When it comes to giving advice to a loved one who has messed up, striking while the iron is hot is likely to get you scalded.
Yes, you may be dying to tell him what he did wrong, what he should have done, what he absolutely needs to do now – and more – but the path of wisdom suggests you zip your lip, at least for the time being.
This doesn’t mean your viewpoint doesn’t count. Not at all. Your feelings are significant; your ideas may be valuable. Yet, if you dump what you’re thinking on the other person while he is still recoiling from messing up, you won’t be heard in the way you want to be heard.
Instead, you can count on one of four responses from the other person:
- Counterattack (i.e. why didn’t you tell me this would happen)
- Defensiveness (i.e. I was only trying to make things better)

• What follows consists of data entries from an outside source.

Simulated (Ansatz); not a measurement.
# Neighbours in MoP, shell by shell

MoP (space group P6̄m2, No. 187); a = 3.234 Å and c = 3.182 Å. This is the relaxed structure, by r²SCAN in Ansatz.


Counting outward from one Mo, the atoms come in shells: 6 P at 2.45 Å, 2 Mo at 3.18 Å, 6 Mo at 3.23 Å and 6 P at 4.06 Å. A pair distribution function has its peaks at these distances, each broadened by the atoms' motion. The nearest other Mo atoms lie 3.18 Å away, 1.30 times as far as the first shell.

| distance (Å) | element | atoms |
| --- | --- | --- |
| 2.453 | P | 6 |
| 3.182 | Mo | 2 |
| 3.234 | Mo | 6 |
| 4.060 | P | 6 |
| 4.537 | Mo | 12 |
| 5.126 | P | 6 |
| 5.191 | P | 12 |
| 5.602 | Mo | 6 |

- Belittling your ideas (i.e. you have no idea what you’re talking about)
- Walking out of the room (i.e. dismissing you, effectively cutting you off)
So, as enticing as it may be to immediately say everything that’s on your mind about what went wrong, it’s better for you to bite your tongue. Why? Because when one is still reeling from disappointment, it’s hard to accept advice or criticism.
So what should you do?
If you can, show some empathy (i.e. you must be feeling really bad), some understanding (i.e. what a disappointment it must be), or, simply, offer a gentle touch.
If you wait for a short period of time (hours, days or even a week) before you speak up, the chances of your being heard, will dramatically increase. So, speak up! But do so while the iron is warm, not hot.
On the other hand, if you wait till the iron is cold, you become tagged as the person who can never let anything go. “There she goes again – always negative – always picking on something.”
Though my advice is geared toward adult or teen communication, my message is best illustrated with a story about a child.
Picture a 4-year-old kid who is running down the steps and falls. His chin is scraped, his knee is bleeding, he’s crying hysterically. Sure, you could berate him for running, tell him to be more careful, or give him a lecture on what could have happened to him. Isn’t it best (even if you are scared, annoyed or inconvenienced) to tend to his wound, tell him you know it hurts, give him a loving hug and save all the rest for later?
So, if you want to be heard when a loved one has messed up, be aware of how and when you respond. Hurting someone when they are already deeply hurt evokes frustrating feelings for both parties.